In July 1971, Cinerama announced plans to make a sequel to Willard, one of the top-grossing films of 1971. Mort Briskin repeated his role as producer, with the screenplay again written by Gilbert A. Ralston. Although Willard was based on the book Ratman's Notebooks by Stephen Gilbert, the screenplay for Ben was original, using only the character of Ben. Moe Di Sesso, who trained the 500 rats used in Willard, trained approximately 4,000 rats for Ben, according to studio publicity notes, which also reported that portions of the picture were shot at the same Wilshire Blvd. mansion, built in 1908 and formerly owned by Howard Verbeck, that was used in Willard.
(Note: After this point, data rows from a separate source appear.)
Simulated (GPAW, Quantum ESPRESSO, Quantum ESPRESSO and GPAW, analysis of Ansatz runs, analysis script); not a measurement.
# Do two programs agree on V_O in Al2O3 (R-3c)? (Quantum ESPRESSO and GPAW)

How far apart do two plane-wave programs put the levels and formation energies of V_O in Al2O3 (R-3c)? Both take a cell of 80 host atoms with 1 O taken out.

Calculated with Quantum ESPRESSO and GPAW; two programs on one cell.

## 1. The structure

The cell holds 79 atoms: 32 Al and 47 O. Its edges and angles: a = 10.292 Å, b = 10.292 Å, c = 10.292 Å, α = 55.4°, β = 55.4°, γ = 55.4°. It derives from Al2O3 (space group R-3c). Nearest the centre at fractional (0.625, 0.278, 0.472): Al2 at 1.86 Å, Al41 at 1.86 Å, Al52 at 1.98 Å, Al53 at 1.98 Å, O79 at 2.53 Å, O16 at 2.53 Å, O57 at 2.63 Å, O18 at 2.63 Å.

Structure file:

A November 3, 1971 Daily Variety news item reported that Ben Frank had been added to the cast, but his appearance in the finished picture has not been confirmed. Harold Lewis is credited with sound on the film's first Hollywood Reporter production chart but in all subsequent charts, Leon M. Leon, who is credited onscreen, is listed rather than Lewis. The extent of Lewis' contribution to the completed film, if any, has not been determined. Although the onscreen credits "introduce" child actor Lee Harcourt Montgomery, he had previously appeared in the 1971 Disney film The Million Dollar Duck (see below).
"Ben's Song," which was sung by Michael Jackson, received an Academy Award nomination for Best Song and won a Golden Globe for Best Original Song. The song became one of the young Jackson's most popular hits and was recorded by several other singers. According to October 1974 Daily Variety and Hollywood Reporter news items, Cinema Songs, the company that first published "Ben's Song," sued Bing Crosby Productions, Cinerama Releasing and Jobete Music Co. over the division of royalties, but the disposition of the case has not been determined. The rat playing Ben won a Patsy Award honoring animal performers, according to a September 1972 Los Angeles Times news item. Although the pressbook for Ben implied that there would be another sequel, featuring 10,000 rats, to be released in 1973, the film was not made.